People v. Fitzgerald

Lahtinen, J. (dissenting).

I respectfully dissent from that part of the majority decision directing a hearing regarding the off-the-record discussion that defendant allegedly had with his attorney about sentence exposure.

“The nature and extent of the fact-finding procedures prerequisite to the disposition of [a motion to withdraw a guilty plea] rest largely in the discretion of the Judge to whom the motion is made” and “[o]nly in the rare instance will a defendant be entitled to an evidentiary hearing” (People v Tinsley, 35 NY2d 926, 927 [1974]; see People v Lewis, 46 NY2d 825, 826 [1978]; People v De Gaspard, 170 AD2d 835, 837 [1991], lv denied 77 NY2d 994 [1991]). “As a general rule, ‘[a]bsent a showing that defendant’s plea is baseless, the Judge to whom the motion is addressed must be entitled to rely on the record to ascertain whether any promises, representations, implications and the *815like were made to the defendant’ and induced his plea of guilty” (People v Ramos, 63 NY2d 640, 642 [1984], quoting People v Frederick, 45 NY2d 520, 525 [1978]). In People v Ramos (63 NY2d at 642), the defense attorney acknowledged providing off-the-record “erroneous sentencing advice” (an issue that defendant’s former attorney in the case currently before us strongly denied in a sworn statement submitted to County Court), but the Court of Appeals nevertheless held in Ramos that “[i]nasmuch as defense counsel’s misadvice concerning the [sentencing] was not placed on the record at the time of the plea, it is not entitled to judicial recognition” (id. at 643).

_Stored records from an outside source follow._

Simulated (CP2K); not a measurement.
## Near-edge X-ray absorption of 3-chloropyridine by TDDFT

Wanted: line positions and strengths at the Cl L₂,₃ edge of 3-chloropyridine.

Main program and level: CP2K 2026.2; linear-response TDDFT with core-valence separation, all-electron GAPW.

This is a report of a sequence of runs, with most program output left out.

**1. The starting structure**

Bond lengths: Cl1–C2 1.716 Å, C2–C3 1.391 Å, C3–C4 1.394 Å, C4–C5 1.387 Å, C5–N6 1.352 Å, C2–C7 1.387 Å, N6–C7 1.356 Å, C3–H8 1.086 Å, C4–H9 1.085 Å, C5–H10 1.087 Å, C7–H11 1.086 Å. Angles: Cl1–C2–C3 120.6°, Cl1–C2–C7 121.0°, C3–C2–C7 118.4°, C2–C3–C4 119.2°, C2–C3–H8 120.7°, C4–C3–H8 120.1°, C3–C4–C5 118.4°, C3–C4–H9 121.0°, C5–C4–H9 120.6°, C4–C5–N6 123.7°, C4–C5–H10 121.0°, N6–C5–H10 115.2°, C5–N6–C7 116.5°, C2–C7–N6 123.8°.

Here, the plea colloquy was thorough. Defendant (who was no stranger to the criminal justice system) acknowledged that he knowingly violated an order of protection by striking, shoving and kicking the victim. At no time during the plea did he equivocate or otherwise cast any doubt on his culpability for the crime to which he pleaded (see People v Seeber, 4 NY3d 780, 781-782 [2005]; cf. People v Leslie, 98 AD2d 977 [1983]). The same judge who took defendant’s plea heard defendant’s motion to withdraw the plea. On the return date of the motion to withdraw the plea, defendant was present with his new attorney, who argued extensively that the motion should be granted based upon the submitted papers and he made no request to have defendant testify or present any further proof at an evidentiary hearing. As held by the majority, defendant’s arguments in his motion about ample time, undue pressure and ineffective assistance were all belied by the record. The record, of course, could not dispositively reveal what occurred in the purported off-the-record discussion between defendant and his former attorney regarding sentence exposure. Nevertheless, in light of the clear allocution admitting guilt and there being nothing indicating that the plea was baseless, I am unpersuaded that this is one of those rare instances in which the failure to conduct an evidentiary hearing constituted an abuse of discretion. I would therefore affirm defendant’s judgment of conviction. Ordered that the decision is withheld, and matter remitted to the County Court of Franklin County for further proceedings not inconsistent with this Court’s decision.